Auburn enters the 2016 season in unfamiliar territory.
The Tigers’ unsteady quarterback situation is far from the only significant question mark on an offense that’s traditionally been the strength of a Gus Malzahn coached team.
A mass exodus at running back combined with an inexperienced group of young wide receivers has the team looking elsewhere on the field for an identity.
The most encouraging place to look is the five-star laden front, which the coaching staff is hoping drives a defensive resurgence.
Never miss a local story.
Auburn’s depth at the position was the talk of fall camp as players on both sides of the ball marveled over the talent in coach Rodney Garner’s meeting room.
“One of the guys was like we’ve got 19 people,” Auburn defensive lineman Montravius Adams said. “I was like, ‘Man.’ When you have depth I really do think it brings out the best in everybody.”

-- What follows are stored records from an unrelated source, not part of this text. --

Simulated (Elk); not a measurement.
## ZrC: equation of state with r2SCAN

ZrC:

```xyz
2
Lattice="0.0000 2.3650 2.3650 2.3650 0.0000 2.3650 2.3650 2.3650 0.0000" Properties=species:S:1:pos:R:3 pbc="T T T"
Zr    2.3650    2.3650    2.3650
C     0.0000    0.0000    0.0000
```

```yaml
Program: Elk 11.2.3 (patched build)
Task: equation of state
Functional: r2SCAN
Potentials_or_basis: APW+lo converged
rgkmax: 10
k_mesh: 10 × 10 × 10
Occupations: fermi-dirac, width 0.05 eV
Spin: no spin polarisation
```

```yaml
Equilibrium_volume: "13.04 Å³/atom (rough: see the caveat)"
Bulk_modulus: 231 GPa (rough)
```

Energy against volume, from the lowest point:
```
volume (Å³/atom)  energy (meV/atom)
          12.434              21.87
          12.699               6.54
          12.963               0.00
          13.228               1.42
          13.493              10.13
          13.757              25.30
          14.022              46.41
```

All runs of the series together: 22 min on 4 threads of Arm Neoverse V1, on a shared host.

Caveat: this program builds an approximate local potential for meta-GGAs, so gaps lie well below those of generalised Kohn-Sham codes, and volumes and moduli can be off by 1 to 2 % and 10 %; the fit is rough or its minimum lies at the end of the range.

It was the same way when the former five-star recruit joined Auburn out of Dooly County (Ga.) along with fellow five-star prospect Carl Lawson back in 2013.
“We were all pushing for starting spots and trying to be productive,” Adams said. “I just feel like that made the older guys play well.”
Auburn recruited well at the position in the latest cycle adding five-star prospects Marlon Davidson and Derrick Brown to a group featuring 2015’s top defensive recruit Byron Cowart and promising underclassmen Jeff Holland and Dontavius Russell.
Garner’s plan for a 10-man rotation isn’t some pipe dream.
“We were kind of talking about the third string group of defensive linemen that are kind of rotating in right now and we’ve got walk-ons on our offensive line that are blocking five-stars on the third string defensive line,” Auburn offensive lineman Robert Leff said. “They do have a lot of depth and I think that’s going to prove well for our defense. I’m excited to see what they can do this year.”
Auburn coaches and players aren’t going out on a limb projecting the unit to be one the better defensive lines in the SEC, but the true upside of the group could hinge on Lawson’s health.
Lawson suffered a cracked hip in the season-opener against Louisville last year. The injury followed a year spent rehabbing the torn ACL that cost him his sophomore season.
The fourth-year junior made it through spring and the early portion of fall camp injury free, but everyone around the projected NFL first round pick is just holding their breath Lawson’s collegiate career doesn’t take another turn of bad luck.
“I think he could be really special,” Garner said. “I’m praying that he’s going to have a full season where he can stay healthy. I would love to see what he can do.”
Garner hasn’t coached a player with similar competitive drive in more than a decade.
“The intangible things Carl Lawson brings to the game are unreal,” Garner said. “His attention to detail, his yearning for knowledge, taking care of his body, working on his craft — I mean I don’t even have words for it. The only guy I have that’s even comparable was (Richard) Seymour.”
Garner mentored Seymour, a former sixth overall pick of the New England Patriots when the coach was a then assistant on Georgia’s staff in the late 90’s.
With Garner understanding what Auburn needs from its defensive line, he put his players “through the fire” during fall camp to get them prepared.
The intense position coach emphasized unity even as he worked to create discord among his ranks by wearing players down physically and mentally.
“We have got to put Auburn first every single day with a purpose in mind we are trying to get better together collectively,” Garner said illustrating his point by linking his hands together. “We have to be a united force, not going to splinter the first time we hit adversity cause you know adversity comes. We have to stay together.”